But I realize now looking back, those times were pure.
To a lesser extent, I’ve experienced something similar recently, since moving to the San Francisco area.
A different aunt and uncle (on mom’s side rather than dad’s) live north of the city, in Marin County, in the town of Point Reyes Station. And while the area is well-served by mobile service and they do have in-home wifi (this is America), the experience of disconnection is similar.
To get to Point Reyes from San Francisco, you first have to drive north over the Golden Gate Bridge. On a sunny day, it’s an epic way to start a road trip.
Then you’ll wind through various suburban bedroom communities on the freeway before turning off to head west. On one route, you’ll pass the unbelievably cute towns of San Anselmo and Fairfax. On another, you’ll probably miss the entrance to Skywalker Ranch, the workplace of George Lucas and home of Skywalker Sound, a subsidiary of Lucasfilm.
About 90 minutes later, after miles of scrubby fields, momentary thickets of Redwood trees, and the occasional farmhouse or cow pasture, you reach Point Reyes Station, which is just a few square blocks of activity.
The town sits at the junction of US Route 1, Tomales Bay, a fifteen-mile long wetlands estuary which leads to the Pacific Ocean, and the sole entrance to Point Reyes National Seashore, a 71,000 acre beachfront environmental and wildlife preserve. Only about 900 people live in the town and surrounding countryside.
Despite its remoteness, Point Reyes Station hasn’t completely avoided bougification. There are a couple of nicer restaurants and a healthy retail strip of both practical, everyday shops and tourist-geared boutiques. My favorites: Coyuchi for organic linens and bedding, and Point Reyes Books for all kinds of topical, pertinent titles, periodicals, and gifts.
Whether for the afternoon or a long weekend, being there requires a purposeful slowdown — a realignment to the rhythm of small town life.
Perhaps most of all, I like it because it’s quiet.
The skies are wide open and clear.
I can really focus, be still.
I get more reading done, and am not so concerned with what I’m missing online. I’ve spent a Sunday afternoon settled in my aunt’s garden to actually read the San Francisco Chronicle cover to cover.
At any moment, I can walk the four minutes into town for coffee at one of the three espresso bars, or for an outing, drive the few miles past Inverness to the Point Reyes Lighthouse, or walk along the beach at Drake’s Bay. Or hike within the park, or watch cattle grazing.
Or, do nothing.
The whole area is diverse with natural, undisturbed beauty, all open for conscientious exploration. Point Reyes and its environs are far from the meticulous, elegant lawns and private gardens of Golden Gate Park, which are deceptive in their grace and scale while still within earshot of sirens and horns, exhaust.

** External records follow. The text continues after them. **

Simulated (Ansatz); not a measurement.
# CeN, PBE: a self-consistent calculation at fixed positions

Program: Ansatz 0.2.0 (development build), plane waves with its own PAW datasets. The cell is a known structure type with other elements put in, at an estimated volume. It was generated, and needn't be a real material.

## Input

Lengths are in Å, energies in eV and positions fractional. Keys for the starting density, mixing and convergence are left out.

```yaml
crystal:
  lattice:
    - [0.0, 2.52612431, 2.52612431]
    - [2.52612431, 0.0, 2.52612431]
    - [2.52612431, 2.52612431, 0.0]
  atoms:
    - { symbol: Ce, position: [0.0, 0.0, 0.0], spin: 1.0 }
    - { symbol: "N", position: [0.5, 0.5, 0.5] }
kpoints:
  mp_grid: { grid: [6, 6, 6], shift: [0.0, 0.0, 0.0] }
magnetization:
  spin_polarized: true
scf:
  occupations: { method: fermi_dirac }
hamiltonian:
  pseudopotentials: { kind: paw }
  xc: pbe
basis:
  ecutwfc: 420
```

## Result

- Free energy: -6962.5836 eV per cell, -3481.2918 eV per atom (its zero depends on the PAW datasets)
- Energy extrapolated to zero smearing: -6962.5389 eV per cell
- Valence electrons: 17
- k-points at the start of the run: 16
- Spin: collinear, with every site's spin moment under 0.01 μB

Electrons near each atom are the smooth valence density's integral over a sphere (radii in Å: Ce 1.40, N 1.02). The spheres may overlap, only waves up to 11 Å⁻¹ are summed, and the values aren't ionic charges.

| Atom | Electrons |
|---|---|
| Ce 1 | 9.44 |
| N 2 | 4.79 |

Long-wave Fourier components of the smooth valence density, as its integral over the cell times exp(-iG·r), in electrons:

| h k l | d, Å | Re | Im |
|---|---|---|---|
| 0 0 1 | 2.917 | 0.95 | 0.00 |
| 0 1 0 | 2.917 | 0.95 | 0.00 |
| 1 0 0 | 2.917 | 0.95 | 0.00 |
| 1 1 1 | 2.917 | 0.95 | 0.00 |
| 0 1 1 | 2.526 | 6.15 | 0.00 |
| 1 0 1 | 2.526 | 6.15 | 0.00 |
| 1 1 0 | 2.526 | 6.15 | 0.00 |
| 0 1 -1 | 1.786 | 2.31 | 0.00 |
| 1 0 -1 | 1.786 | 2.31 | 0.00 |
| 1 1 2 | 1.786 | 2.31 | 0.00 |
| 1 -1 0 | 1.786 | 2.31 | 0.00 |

After just a few days away, I always feel better. There’s renewed vigor for the difficulties of life. Sometimes a new idea or insight or revelation to chew on. Certainly an appreciation for the complexity, but ultimate simplicity, of life. What matters vs. what is less pressing.
It’s sorta funny to notice the cyclicality and irony in longing for stints away from busy, titillating city life as an adult— the same sort I feared as a kid. I didn’t appreciate it then, but getting away to a slower pace, perhaps to see something natural and visceral, is quiet space for the soul.
It’s restorative. It balances out the cortisol high that we all endure most days. Travel writer Pico Iyer says it well: “we instinctively feel that something inside us is crying out for more spaciousness and stillness to offset the exhilarations of movement and the fun and diversion of the modern world.”
I suppose it’s nothing new for many, but for urbanists and lovers of dense built environments like me, it comes as a surprise to realize that escape is essential.
Wherever and however you do it, I hope you take the time and make the space to escape.